Monday 29 May 2023


Today's navigation - Kennet and Avon

Another great morning as we prepared to set off - the river was still running pretty fast and so we took the precaution of casting off two-handed. Normally, this would be done by one person but from our experience as we came in last night (and also of the story from a hire boat) we knew that if the bow rope was cast off, there was a real risk that the boat would be swept around by the time we reached the stern and freed that.

As we mentioned yesterday, the first lock, Monkey Marsh, was close by, just after the river junction. This was one of 20 locks on the Reading side of the navigation to be built in this fashion. It has conventional straight sides up to the level of the downstream side but then sloping turf banks for the upper section. The width can just be seen from the protective metal railings. According to the accompanying information boated, this lock was reconstructed in this style during the restoration project - the only original one is back at Theale. Operating this lock took even longer as a sign on the balance bream requesting that it beleft empty - and it empties sloooowly.

A manual swing bridge follows very soon - it proved to be remarkably easy to swing but, of course, you do not know that until you try it!

Most of the K and A manual bridges have pin and chain to secure them in position. A picture indicates how it is used - the threaded pin screws by hand into the hole in the end of the bridge deck. If it proves difficult to turn then the top of the pin is the same size as paddles and can fit a standard windlass. Alas, most are located too close to the side structure to allow a windlass to make many turns quickly so it only really is useful to loosen it. 
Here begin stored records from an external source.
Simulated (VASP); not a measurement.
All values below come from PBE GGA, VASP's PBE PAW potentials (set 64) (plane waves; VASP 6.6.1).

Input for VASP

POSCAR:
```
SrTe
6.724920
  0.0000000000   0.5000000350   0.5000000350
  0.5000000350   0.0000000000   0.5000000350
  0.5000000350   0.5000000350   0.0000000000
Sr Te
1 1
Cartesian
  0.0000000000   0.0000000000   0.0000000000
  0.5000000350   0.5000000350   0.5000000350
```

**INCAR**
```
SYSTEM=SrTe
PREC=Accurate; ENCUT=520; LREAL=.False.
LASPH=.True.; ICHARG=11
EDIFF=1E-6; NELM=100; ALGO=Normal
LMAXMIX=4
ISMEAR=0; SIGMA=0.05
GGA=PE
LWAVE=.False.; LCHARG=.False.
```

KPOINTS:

As we were coming up the next lock a Scouts Association boat arrived with a party of enthusiastic Brownies and their leaders. At least it meant that we could leave the gates open for  them to enter!

In places the reeds in the water have been left to their own devices and so expand rapidly. here , the warning of an impending weir (sluice) is soon to disappear altogether and even now is onlhy meaningful if you know what it should say!

The next lock follows directly after a railway bridge. As it is also on a bend it is not possible to see where the landing is until almost the last moment.

The river flows in under this footbridge, very close to the lock (just out of shot to the left). The landing is in fact opposite and initially we thought that the flow would keep the boat happily against the landing but we discovered that the front end of the boat is pulled sharply away!

Ham Lock, which later proved to be our last lock of the day, appears to have presented a challenge to the restorers who used very large bolts set into the ground at a downward angle to hold the wash walls in place. The whole of the wall inside the lock was similarly restrained.

As we looked back down the river from a junction above the lock we could see the original mill building. As far as we can discover it has been a small hotel but now a private home. 

We hoped to be able to moor between Ham and Greenham Locks where there is a wooden footbridge leading to two supermarkets just metres from the canal. The building behind the moored boat is Lidl and Tesco is visible in the photo to the left.

It was really lunch time but we opted to do our shopping first at the Tesco store. It was convenient not to have to carry two bottles of milk as well as other grocery items any further than over the bridge!

By the time we had had our lunch we readily agreed that we could stay put for the night. Although there is quite a bit of foot traffic it is otherwise quiet.

After stowing away the shopping, Christine discovered that we really needed another four items to last us until the week end! Mike went over the bridge, this time to Lidl (well, we need to be fair!) At least the bag was lighter than the first time.